"Malcolm Harris" - The Get Lost Generation

http://www.commondreams.org/view/2011/08/21
Ask a headline writer at any paper of record and they’ll tell you that today’s young people are “The Lost Generation.” They tend to use this label as if Hemingway and Fitzgerald hadn’t stumbled their way through half the bars in Paris under the same flag. Unfortunately, the youths of today aren’t lost in a morass of sex, art, booze, and politics (not necessarily in that order), but rather can’t find a path through the haze of economic insecurity and impending ecological catastrophe. The current use of the term draws less from those charmed ex-pats than from “The Lost Decade”, the name given to Japan’s period of economic stagnation during the 90′s. But the two uses point towards different aspects of sociohistorical lostness: one is about a generation not knowing what to do with its capacity within society, the other about a society that doesn’t know what to do with its capacity for generation, a world that seems to have already made too much of everything. It is unclear in which way my generation is lost, whether it refers to the seemingly misdirected lives of 20-somethings or our potential that may go unrealized due to the employment crisis and over-production - unless we open new paths. Having read the essays that follow, I think it’s a bit of both.

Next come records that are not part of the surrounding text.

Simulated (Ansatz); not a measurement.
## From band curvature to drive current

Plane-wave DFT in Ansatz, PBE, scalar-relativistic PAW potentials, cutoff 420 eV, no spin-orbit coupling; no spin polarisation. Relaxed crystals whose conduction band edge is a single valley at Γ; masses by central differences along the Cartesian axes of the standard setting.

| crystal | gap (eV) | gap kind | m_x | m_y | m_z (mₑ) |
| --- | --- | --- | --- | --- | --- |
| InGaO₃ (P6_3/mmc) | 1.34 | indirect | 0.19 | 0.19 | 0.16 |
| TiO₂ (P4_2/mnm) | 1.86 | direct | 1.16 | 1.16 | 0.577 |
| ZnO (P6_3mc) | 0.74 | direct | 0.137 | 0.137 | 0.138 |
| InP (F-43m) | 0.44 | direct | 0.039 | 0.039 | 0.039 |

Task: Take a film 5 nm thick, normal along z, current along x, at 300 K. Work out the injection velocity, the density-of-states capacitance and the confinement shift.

Of course the absent jobs that could make us “productive” members of society go a long way toward answering the question of direction. Young people are semi-autonomous when it comes to our life choices, but we are subject as a population to economic and environmental conditions; one could say we are lost because we have been lost. Even so, we don’t seem to be going anywhere. The new phase of “emerging adulthood” described in the now infamous New York Times Magazine article on 20-somethings involves a return to the parents’ home, (as in Lauren Westerfield’s “Flexible Lives, Flexible Relationships.”) Nothing could be more found. There is also some irony in calling the most connected generation in the history of mankind “lost.” The phone in my pocket can not only tell me where I am, but where I might want to go next and how to get there. There are ways in which we could not get lost if we tried.